Devon Energy Corp. has increased its stake to 50% in the deepwater Cascade discovery of the emerging lower Tertiary trend of the Gulf of Mexico. Cascade was discovered by Devon and partners BHP Billiton and Petrobras America Inc. in mid-2002 (see Daily GPI, June 4, 2002).
Earlier this month, Devon and Petrobras bought out BHP Billiton’s working interest in the 23,000-acre Cascade field for an undisclosed amount. Cascade covers Walker Ridge blocks 205, 206, 249 and 250. In late July, the Minerals Management Service approved a Cascade Unit Agreement and a Suspension of Production (SOP) to protect the unit from lease expiration and to authorize commercial development.

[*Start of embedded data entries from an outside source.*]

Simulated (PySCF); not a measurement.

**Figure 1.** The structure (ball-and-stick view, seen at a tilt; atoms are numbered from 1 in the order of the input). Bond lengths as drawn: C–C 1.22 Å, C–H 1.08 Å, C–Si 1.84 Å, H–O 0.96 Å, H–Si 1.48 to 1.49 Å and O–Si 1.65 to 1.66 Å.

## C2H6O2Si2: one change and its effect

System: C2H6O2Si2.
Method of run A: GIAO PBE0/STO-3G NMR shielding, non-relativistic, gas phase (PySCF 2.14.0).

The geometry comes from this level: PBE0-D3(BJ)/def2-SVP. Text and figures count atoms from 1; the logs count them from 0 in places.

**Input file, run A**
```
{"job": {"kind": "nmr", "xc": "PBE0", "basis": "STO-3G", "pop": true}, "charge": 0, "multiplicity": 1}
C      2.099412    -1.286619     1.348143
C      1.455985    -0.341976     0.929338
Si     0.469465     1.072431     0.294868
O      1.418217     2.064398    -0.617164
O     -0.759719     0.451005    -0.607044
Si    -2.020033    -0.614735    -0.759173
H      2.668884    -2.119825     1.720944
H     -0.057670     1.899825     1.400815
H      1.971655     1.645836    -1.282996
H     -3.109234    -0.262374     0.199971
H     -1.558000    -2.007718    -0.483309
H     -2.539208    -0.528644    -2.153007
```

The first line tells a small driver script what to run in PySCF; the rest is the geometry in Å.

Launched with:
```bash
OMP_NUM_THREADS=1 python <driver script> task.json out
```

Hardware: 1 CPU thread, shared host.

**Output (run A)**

“Our extensive knowledge of the lower Tertiary play, growing confidence in the performance of the reservoir and our partnership with one of the leading producers in deepwater developments encouraged us to increase our share of Cascade and move the project ahead quickly,” said Devon’s Stephen J. Hadden, senior vice president, exploration and production. “We plan to fast-track development and see first production into an FPSO [floating production, storage and offloading unit] before the end of the decade.”
The 2002 Cascade discovery encountered more than 450 net feet of pay and was followed by two delineation wells in 2005. The two wells drilled in 2005 encountered 200 net feet and 500 net feet of pay, respectively. Future plans for Cascade include drilling a fourth well as part of a phased-development plan. Devon is forecasting first production from two wells in late 2009.